The Zinnia is an excellent plant where a low hedge is desired. It averages a height of three feet. It is compact and symmetrical in habit, branching quite close to the ground. It is a rapid grower, and of the very easiest culture. It comes into bloom in July, and continues to produce great quantities of flowers, shaped like miniature Dahlias, in red, scarlet, pink, yellow, orange, and white, until frost comes. It makes a most gorgeous show.
Kochia, more commonly known as "Burning Bush" or "Mexican Fire-Plant," is a charming thing all through the season. In summer it is a pleasing green. In fall it turns to a brilliant red, hence its popular names, as given above. Its habit is very compact, and one of great symmetry. If the plants are set about a foot apart, and in two rows,—these rows a foot apart,—you will have a low hedge that will be as smooth as one of Arbor Vitæ after the gardener has given it its annual shearing. When the bush takes on its autumnal coloring it is as showy as a plant can well be, and is always sure of attracting attention, and being greatly admired.
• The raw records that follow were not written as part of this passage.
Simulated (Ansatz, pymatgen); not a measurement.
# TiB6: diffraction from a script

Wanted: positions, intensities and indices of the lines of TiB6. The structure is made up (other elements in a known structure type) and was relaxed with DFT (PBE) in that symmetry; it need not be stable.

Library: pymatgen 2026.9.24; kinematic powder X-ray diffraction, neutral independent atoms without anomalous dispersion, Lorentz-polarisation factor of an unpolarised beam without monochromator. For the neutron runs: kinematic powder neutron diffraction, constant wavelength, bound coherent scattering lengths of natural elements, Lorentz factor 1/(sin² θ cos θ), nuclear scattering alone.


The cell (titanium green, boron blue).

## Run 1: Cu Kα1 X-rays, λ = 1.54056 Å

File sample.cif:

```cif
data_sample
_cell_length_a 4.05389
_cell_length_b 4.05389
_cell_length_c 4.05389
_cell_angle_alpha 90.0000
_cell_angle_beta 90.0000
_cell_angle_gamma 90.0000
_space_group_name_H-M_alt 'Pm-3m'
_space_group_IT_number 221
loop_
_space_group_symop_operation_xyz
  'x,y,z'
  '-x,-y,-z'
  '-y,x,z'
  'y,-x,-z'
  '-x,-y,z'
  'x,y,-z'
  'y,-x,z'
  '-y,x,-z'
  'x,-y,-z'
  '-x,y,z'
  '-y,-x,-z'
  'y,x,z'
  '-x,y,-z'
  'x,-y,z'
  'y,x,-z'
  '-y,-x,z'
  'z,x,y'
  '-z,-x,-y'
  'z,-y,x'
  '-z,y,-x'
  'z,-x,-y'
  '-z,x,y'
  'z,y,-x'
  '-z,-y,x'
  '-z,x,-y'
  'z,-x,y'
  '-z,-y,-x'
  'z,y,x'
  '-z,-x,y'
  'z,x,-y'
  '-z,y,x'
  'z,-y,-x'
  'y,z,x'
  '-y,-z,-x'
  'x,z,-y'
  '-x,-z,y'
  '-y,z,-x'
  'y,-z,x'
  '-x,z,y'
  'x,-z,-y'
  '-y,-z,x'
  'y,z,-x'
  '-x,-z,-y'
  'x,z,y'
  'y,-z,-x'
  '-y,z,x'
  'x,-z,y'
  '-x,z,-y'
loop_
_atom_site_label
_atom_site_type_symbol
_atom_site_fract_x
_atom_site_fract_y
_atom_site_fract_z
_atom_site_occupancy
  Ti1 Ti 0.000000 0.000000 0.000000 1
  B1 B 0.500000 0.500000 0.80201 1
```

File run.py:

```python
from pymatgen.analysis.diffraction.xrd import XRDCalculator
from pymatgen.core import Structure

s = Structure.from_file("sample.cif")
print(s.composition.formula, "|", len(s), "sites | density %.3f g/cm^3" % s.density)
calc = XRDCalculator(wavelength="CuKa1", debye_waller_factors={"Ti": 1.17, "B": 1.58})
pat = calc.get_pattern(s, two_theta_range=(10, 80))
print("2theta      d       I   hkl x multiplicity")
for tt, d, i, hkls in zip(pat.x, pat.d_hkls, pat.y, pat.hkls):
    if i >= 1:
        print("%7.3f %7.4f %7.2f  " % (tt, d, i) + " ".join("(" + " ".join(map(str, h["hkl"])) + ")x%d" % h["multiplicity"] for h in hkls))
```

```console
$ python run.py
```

Amaranthus is another very pleasing plant for hedge purposes. It grows to a height of about four feet. Some varieties have a dark, bronze-green foliage, others foliage of a dull, rich Indian-red, while some are yellow-green—quite rare among plants of this class. The flowers, which are small, individually, are thickly set along pendant stems, and give the effect of ropes of chenille. In color they are a dull red, not at all showy in the sense of brilliance, but really charming when seen dropping in great profusion against the richly colored foliage. Our grandmothers grew the original varieties of this plant under the name of "Prince's Plume," "Prince's Feather," or "Love Lies Bleeding." But since the florists have taken it in hand, and greatly improved it, it no longer retains the good old names which always meant something. To secure the best results with this plant, when grown as a hedge or screen, set it in rows about a foot apart, each way, and use some of the dwarf sorts for the front row. Or a flowering plant of contrasting color—like the Nasturtium, or the double yellow Marigold, or the velvety African variety, with flowers of a dark maroon shading to blackish-brown—can be grown at its base, with fine effect.
THE ODDS AND ENDS CORNER
Sweet Peas make a good screen if given proper support, and planted thickly.
"I would like a large group or bed of ornamental foliaged plants on the lawn, but have grown rather tired of Cannas and Caladiums. What would you suggest? I don't want anything hard to grow."
If very large plants are wanted, I would advise, as best of all, Ricinus, better known, perhaps, as Castor Bean, or Castor Plant. This is an annual of wonderfully vigorous growth. It often reaches a height of ten feet, in good soil, with a corresponding spread of branches. Its leaves are often a yard across, of a dark coppery bronze, with a purplish metallic lustre that makes the plant very striking. The best effect is secured by growing four or five plants in a group. None of the tropical plants that have come into prominence in gardening, during the past ten or twelve years, are nearly as effective as this easily-grown annual, whose seeds sell at five cents a package. For a very prominent location on the lawn or anywhere about the home-grounds no better plant could be selected.
The Amaranthus advised for hedge use makes a very showy circular bed on the lawn when grown in large masses, in the centre, surrounded with flowering plants of a strongly contrasting but harmonious color. The Calliopsis, rich golden-yellow marked with brown, combines charmingly with the dull, deep, rich reds which characterize the foliage and flowers of the most desirable varieties of this too much neglected annual. There are new varieties advertised of rather dwarf habit, with golden-green foliage, that could be used about the red-leaved kinds with fine effect.